Schout Pieter Tonneman, pltf. v/s Andreis Joghimsen, deft. Pltf requests definite judgment on the monies deposited by the deft. Regarding the irregular tapping on the Sabbath to negroes and heard the 28. Feb. last. Deft. denies having tapped on a Sunday during preaching. Is asked if he will swear, that he gave no drink, either directly or indirectly, himself or by his wife, at the time when Steenwyck's negro played the Jews harp at Govert Loockerman's? Answers, Yes; and confirmed the same on oath at the hands of the President. Therefore Burgomasters and Schepens excuse him for the fine fixed therein and dismiss the Officer's demand and adopted conclusion herein.
-- Minutes of the Court of Burgomasters and Schepens of New Amsterdam, 7 March 1662
Although most Africans in New Netherland were deemed slaves or "half-slaves," not all relationships between Dutch and African descendants were based on the slave-master relationship. In fact, African and European relationships were amicable at times. Free white settlers sometimes served as witnesses for marriages between enslaved people, slaves and servants gathered for leisure activities and worked together. In a few instances, black and white New Netherlanders even married and had children together.
Sundays, holidays, and evenings provided enslaved Africans with time off to relax and meet with fellow New Netherlanders. Although the use of alcohol was prohibited on the Sabbath and other religious holidays, free and enslaved New Netherlanders frequently met and enjoyed alcoholic beverages on these days. In 1662, for example, Andries Joghimsen appeared in court for serving black New Netherlanders alcohol on Sunday, and Geertje Teunis was accused of serving hard liquor to a slave on the "Day of Fasting."
The colony did not have laws that forbade interracial marriages, and not once did the Dutch Colonial Council punish interracial relationships. These relationships may have been frowned upon, but they were certainly not prohibited. Several African and Dutch New Netherlanders married, and multiple children came out of these interracial relationships. The Dutch Reformed Church consecrated these marriages and the baptisms of their children, which suggests that the church did not object to interracial marriages. As long as both partners were protestant Christians, the Church accepted their unions. In 1650, for example, Harmen Janszen from Hessen, a German immigrant, married Maria Malaet from Angola, and Jan "the negro" married Annetie Abrahams in the Dutch Reformed Church of Brooklyn in 1663.
Some Dutch settlers had intimate relations with their slaves. The most well-known example is that of Captain Jan de Vries who had a child with one of his enslaved women, a woman referred to as Elaria (also referred to as Elarij, Clara, Hillarij, and Swartinne). De Vries named their son Jan and had him baptized in New Amsterdam's Dutch Reformed Church in August of 1647. Records do not reveal whether or not the couple married, but Elaria did inherit part of his property in Manhattan close by the Fresh Water pond.
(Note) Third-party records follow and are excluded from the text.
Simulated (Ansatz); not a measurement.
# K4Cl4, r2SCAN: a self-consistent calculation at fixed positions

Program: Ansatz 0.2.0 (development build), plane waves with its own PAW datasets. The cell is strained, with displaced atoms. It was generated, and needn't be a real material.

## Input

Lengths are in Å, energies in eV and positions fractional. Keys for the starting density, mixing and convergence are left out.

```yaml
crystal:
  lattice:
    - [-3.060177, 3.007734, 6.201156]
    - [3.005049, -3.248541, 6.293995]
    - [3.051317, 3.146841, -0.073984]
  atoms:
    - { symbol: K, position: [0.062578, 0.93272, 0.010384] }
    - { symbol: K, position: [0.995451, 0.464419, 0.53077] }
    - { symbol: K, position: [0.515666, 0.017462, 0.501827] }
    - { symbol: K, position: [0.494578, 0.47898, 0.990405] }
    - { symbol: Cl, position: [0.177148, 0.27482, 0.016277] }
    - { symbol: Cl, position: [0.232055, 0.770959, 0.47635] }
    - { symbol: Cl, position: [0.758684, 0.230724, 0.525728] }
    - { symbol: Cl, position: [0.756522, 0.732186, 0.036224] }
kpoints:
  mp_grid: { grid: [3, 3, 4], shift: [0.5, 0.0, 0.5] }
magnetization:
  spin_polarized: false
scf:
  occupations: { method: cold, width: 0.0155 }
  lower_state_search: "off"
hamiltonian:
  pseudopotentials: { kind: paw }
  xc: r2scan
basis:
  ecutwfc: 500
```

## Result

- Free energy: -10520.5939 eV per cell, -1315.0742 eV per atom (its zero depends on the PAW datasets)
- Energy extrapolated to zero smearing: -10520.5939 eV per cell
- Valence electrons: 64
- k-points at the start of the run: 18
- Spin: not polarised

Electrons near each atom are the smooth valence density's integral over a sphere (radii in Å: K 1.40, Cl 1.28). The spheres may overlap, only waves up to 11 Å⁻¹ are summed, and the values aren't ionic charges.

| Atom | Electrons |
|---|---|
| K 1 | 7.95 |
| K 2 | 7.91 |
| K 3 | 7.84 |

Anthony Jansen Van Salee and Grietje Reyniers were the colony's most infamous interracial couple. Van Salee, also known as Anthony Jansen de Turck, Anthony Jansen van Vaes, or Anthony Jansen the Mulatto, born in Cartagena, was a settler of Dutch and African descent. Not only was his mother African, his father was a Dutch privateer who converted to Islam. He met his wife Grietie Reijniers in the Dutch Republic where they agreed to marry. Once they settled in New Netherland, they quickly received a questionable reputation. The couple appeared in the colony's court on multiple occasions for various offenses, many of them slander or debt related. Eventually, this led to their banishment from New Amsterdam in 1639. It remains unclear if the fact that they were an interracial couple contributed to their troubled reputation, but it certainly did not help their case.
While the relationships between white and black New Netherlanders were often better than presumed, physical appearance and ethnic background did inform certain assumptions or prejudices. Reverend Jonas Michaelius, for instance, described Angolan women as "thievish, lazy, and crude trash." When Jeremias Van Rensselaer wrote to his brother about a land grant dispute, he used the phrase "as if my Negro had said it" to indicate that his protests had been considered valueless.1 These and other similar examples of racial attitudes show that racial prejudice existed in the colony, but interracial relationships proved much more complex than is often assumed.